'Before Billy the Kid' looks at outlaw before he was famous

A look at the famous New Mexico outlaw before he was known as ‘The Kid’

“Before Billy the Kid” by Melody Groves

Books about the outlaw Billy the Kid keep coming. The latest is “Before Billy the Kid: The Boy Behind the Legendary Outlaw.”

The author is Melody Groves, an award-winning Albuquerque writer of Western fiction and nonfiction.

In an author’s note, Groves writes about her growing curiosity about the youngster William Henry McCarty, branded Billy the Kid late in his short life. That curiosity led her to take a strong interest in what she called the human side of the legend. Billy’s personality, manner, looks, emotions and interests are referenced in this compact biography. Billy is described as “soft-spoken” and as “a likable, easygoing teenager.” There’s a brief description of Billy’s physiognomy at age 16: “Wavy brown hair topped an oval face betraying the down of incipient mustache and beard. Expressive blue eyes caught everyone’s notice. So did slightly protruding front teeth.”

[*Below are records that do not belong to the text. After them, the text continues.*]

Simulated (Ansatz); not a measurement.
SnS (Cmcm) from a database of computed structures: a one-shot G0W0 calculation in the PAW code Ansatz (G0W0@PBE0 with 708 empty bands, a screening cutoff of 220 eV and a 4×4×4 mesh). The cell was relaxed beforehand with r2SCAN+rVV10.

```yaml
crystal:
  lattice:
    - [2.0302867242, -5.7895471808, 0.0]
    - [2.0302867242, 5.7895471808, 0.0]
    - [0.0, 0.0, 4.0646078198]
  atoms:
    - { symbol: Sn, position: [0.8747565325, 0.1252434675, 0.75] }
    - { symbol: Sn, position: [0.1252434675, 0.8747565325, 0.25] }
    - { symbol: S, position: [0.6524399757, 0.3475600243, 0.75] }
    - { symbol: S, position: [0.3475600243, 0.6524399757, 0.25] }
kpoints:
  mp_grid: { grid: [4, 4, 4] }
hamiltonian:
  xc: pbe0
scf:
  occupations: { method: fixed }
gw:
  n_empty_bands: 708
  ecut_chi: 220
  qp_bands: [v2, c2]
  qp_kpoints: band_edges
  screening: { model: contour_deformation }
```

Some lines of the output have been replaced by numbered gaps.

Groves writes that he was a gentleman around women, that Hispanic men, generally, liked him, while many Anglo men thought he was out to steal their cattle.

Melody Groves

In the chapter “The Making of the Kid” there’s a series of unattributed descriptions about Billy’s nature: He “combined good humor with a flaming, hair-trigger temper. When provoked he could explode into deadly rage that carried no warning. However, he was sunny by nature, open and generous. He laughed frequently … He boasted a quick mind and superior intelligence, and he could read and write.”

In the chapter “Catching the ‘Fever,’ ” Groves writes about Billy’s musicality. When his family briefly lived in Santa Fe in the mid-1870s, he played piano in the lobby of Santa Fe’s Exchange Hotel (also known as La Fonda) and he was a busker, taking his “beautiful tenor voice” to the streets to make extra money.

Groves writes that newspaper articles and friends noted Billy’s interest in “song, dance, harmonica playing and acting.”

The family left Santa Fe for a mining camp near Silver City and then moved to the boom town that was Silver City. There Billy continued to demonstrate his artistic talents, Groves writes, acting in school plays, singing in Spanish and dancing to Spanish folksongs.

“I think he’s a boy all the way through,” Groves said in a phone interview. “By the age of 14 he had to be a man when he took off from Silver City for Arizona to find his absent stepfather (William Antrim).”

Another reason Billy fled was a Silver City boarding house owner reported him to authorities for having clothes she suspected were stolen.

“Billy was an orphan kid and she wondered where he got the nice clothes,” Groves said.

The book relates Billy’s time along the New Mexico-Arizona border, where he was a nomadic cowboy, and became an excellent horseman while honing his Spanish language skills.

“In many ways, Billy the Kid is my outlaw and my hero,” she writes.

Groves says that sentiment comes in part from growing up in Las Cruces.

Her family home was in a pecan orchard about a mile from La Mesilla, where Billy had stood trial in early 1881 for the killing of Sheriff William Brady in Lincoln.

Groves remembers she and a neighbor kid walking through cotton fields and past an old adobe house to reach La Mesilla Plaza’s cobblestone streets. They headed for a souvenir shop that had originally been the town jail.

Groves said she imagined Billy pleading his case to a jury – that he hadn’t fired at Brady, but rather at Deputy Billy Mathews against whom he held a grudge. The jury found Billy the Kid guilty of killing Brady.

“There was something that attracted me to him. He fought injustice. He was accused of all sorts of things. … He wasn’t given opportunities he should have had. For example, he wanted to buy a ranch. He wasn’t taken seriously because he looked so young. He was not treated fairly,” Groves argued.

The author’s note also states, “He was a man of his time, a boy who did the best he could under trying circumstances, a boy forced into adulthood before he was ready,” In effect, a man-boy, as many other children in the West no doubt were.

Groves said she tried to clear up misconceptions about facts about Billy as a child. “There’s a lot of conjecture. That’s what I did, (put in) a lot of conjecture. But I did it logically, and from a woman’s point of view,” she said

Because his mother Catherine McCarty did not leave a family Bible, no proof exists of Billy’s birthdate and place of birth, Groves said.